It’s indeed befitting that property takes primacy over life

Police round up protesters in Kibera on August 12, 2017. The residents were unhappy with the presidential election results. Security officers had to fire teargas in the air in an attempt to force everybody to stay calm. PHOTO | EVANS HABIL | NATION MEDIA GROUP

What you need to know:

  • It is difficult to arrest a grieving community of protestors who can turn into looters at a moment’s notice.
  • Victims are the best witnesses to identify a shooter, and if they are not alive, the investigation is a dead end.

Looters should be shot, right? On sight — and out of sight. On the streets and in their beds.

Because property in Kenya takes primacy over life.

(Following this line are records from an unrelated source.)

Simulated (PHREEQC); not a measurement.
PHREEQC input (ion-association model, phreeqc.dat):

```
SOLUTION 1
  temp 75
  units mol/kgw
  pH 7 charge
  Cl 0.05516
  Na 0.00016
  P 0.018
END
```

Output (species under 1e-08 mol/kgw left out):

There is no point in wasting precious police time on the rigmaroles of arrest, trial, defence and conviction or acquittal.

RIOTS
You see, on Friday night, August 11, after the announcement of the presidential election results in Kenya, police were already in Kibera, reputed to have the highest concentration of wealth in Kenya because intelligence had shown that people envious of each other’s poverty would be looting and carting it away.

No arrests were made — neither in Kibera nor in Mathare; not in Kisumu or Homa Bay or Migori where grief over the election result was fuelling indiscriminate criminality right into people’s dreams.

It is difficult to arrest a grieving community of protestors who can turn into looters at a moment’s notice.

GRIEVANCE
Despite the steady economic growth these past few years, which should have seen thousands move out crowded settlements into better accommodation, some people chose to wait for the election to do their worst.

These crowded places harbour grousing individuals with a criminal bent lugging grievance from birth, unlike in the suburbs that manufacture oxygen in the garden leaves and have secret alcoves for holding hard-earned wealth.

As it were, those celebrating the presidential results in jubilation posed no risk of looting, and no harm came to them — itself an object lesson to be happy in all things.

POLICE
Security officers in Kibera, as in many other such places, fired teargas in the air in an attempt to force everybody to stay calm, and indoors, where multitudes had nightmares about dreadlocked militia in police uniform sorting them by tribe and slaughtering them.

At dawn the following day, just in case the teargas had worn off, police fired a few rounds of live ammunition in the air to discourage looters from venturing outside.

They then kicked down a few rickety tin doors that looked singularly unsafe in order to let in some sunshine.

Sunshine is a great antiseptic, so after it shone on Kibera, the police withdrew until nightfall.

MURDER
Right behind them, anonymous volunteers carted unclaimed goods from kiosks to the waiting police lorries, which were driven to secret destinations for safekeeping of the lost property.

The numerous spent cartridges collected in the streets do not prove any of the 28 deaths the Kenya National Commission on Human Rights documented as occurring over the weekend from gunshots.

So far, the police are not aware of anyone who died from their weekend expedition.

LAW AND ORDER

If there is no body, the death can rightly be classified by the government as a fake.

The absence of evidence in the form of bodies in the mortuaries should suffice as proof of police professionalism in upholding law and order at a time when the country seeks peace and quiet.

Victims are the best witnesses to identify a shooter, and if they are not alive, the investigation is a dead end.

Given the number of guns in criminal hands, there is no telling who is responsible for each and every gunshot wound.

CAPITAL CRIMES
Videos of men in uniform kicking down doors could just as well be stage-managed fakes that do not merit a police response.

Since looting is the greatest menace facing Kenya — going by how many undischarged looters have been bundled out of the governors’ residences across the country.

Looting ranks up there with capital crimes, and must be punished by summary execution.

Unless people are carrying their loot by respectable means and in hard currency, they should be shot.

This is what the police mandate to protect lives and property means.

The writer is a Programme Advisor, Journalists for Justice. The views expressed here are his own and do not reflect those of JFJ.